Answering student questions

Answering student questions

di Lejla Dzanko -
Numero di risposte: 1

Dear all,

a reminder that if you have questions about the code in general, you should ask them here as that way you might receive an answer faster and also others can benefit from the answer.

Questions specific to your project can be sent via email or posted here if you'd like.

I am going to post a few questions I got via email:


  • For some reason  I cannot search for tweets prior to November 23rd 2022

In Lab 1 we used the recent search API that can only access data from the last week. I talked about the limitations of different access levels in class. In order to collect data from any point in time, you should try applying for Academic research access. You can read a guide written by your classmate on how to do it in the Student forum of the website.

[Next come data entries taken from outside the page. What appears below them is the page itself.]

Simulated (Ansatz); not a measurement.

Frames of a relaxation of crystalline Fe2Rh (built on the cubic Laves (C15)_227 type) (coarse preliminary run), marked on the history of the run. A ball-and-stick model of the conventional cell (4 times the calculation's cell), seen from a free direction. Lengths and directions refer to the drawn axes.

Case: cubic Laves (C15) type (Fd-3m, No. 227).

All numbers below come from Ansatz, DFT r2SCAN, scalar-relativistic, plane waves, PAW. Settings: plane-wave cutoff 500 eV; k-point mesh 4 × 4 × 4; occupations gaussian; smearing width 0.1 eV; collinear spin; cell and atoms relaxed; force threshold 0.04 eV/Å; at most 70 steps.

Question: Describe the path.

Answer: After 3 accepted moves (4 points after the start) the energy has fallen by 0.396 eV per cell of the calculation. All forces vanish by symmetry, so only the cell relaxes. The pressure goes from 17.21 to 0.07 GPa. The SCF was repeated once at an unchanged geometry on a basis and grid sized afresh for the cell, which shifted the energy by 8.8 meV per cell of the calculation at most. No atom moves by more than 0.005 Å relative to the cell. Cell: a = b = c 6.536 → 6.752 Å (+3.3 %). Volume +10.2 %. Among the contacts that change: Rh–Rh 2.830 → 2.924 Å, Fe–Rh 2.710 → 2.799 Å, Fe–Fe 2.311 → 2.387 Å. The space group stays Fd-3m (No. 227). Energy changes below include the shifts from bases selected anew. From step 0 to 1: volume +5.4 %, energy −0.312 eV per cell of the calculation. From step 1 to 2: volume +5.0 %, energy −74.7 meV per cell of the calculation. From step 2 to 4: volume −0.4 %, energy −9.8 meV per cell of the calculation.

  • Is there a way to put a limit on how many tweets we want, being that the topic is very talked about and the code ran for almost an hour getting tweets within a 24 hour period?
What you can do is:
  1. change the code so it does not paginate until the end of results, currently it runs as long as there is a "next_token" in the response but you can choose to stop it after the first, second or n-th time so if you collect data day-by-day you'd get <=500 tweets from each day
  2. use smaller time periods (f.e, one hour. ten minutes, etc)
  • We wanted to know that is the number of the hashtag are important? Is it good to choose a general topic or a specific name? Can we use just a part of a specific hashtag or we should take all of it?
Once you pick out a topic, you can search for it using Twitter (manually, here: https://twitter.com/explore) and see what hashtags people are using when talking about it. I would say that the number of hashtags is not important, as long as they are relevant. You should use hashtags the way they appear in the tweets. You can also do a trial run (collect tweets from few key points, but use the approach I mentioned above, i.e do not download all results, but just a sample, 500 tweets per day or so) and then extract the hashtags like we did in Lab2 and rank them (by frequency/degree or by PageRank). That would give you a good idea on which hastags to include. Btw, you also don't have to use hashtags. It can be a keyword or you can search for tweets posted by a specific account, etc, etc.

Ciao,
L.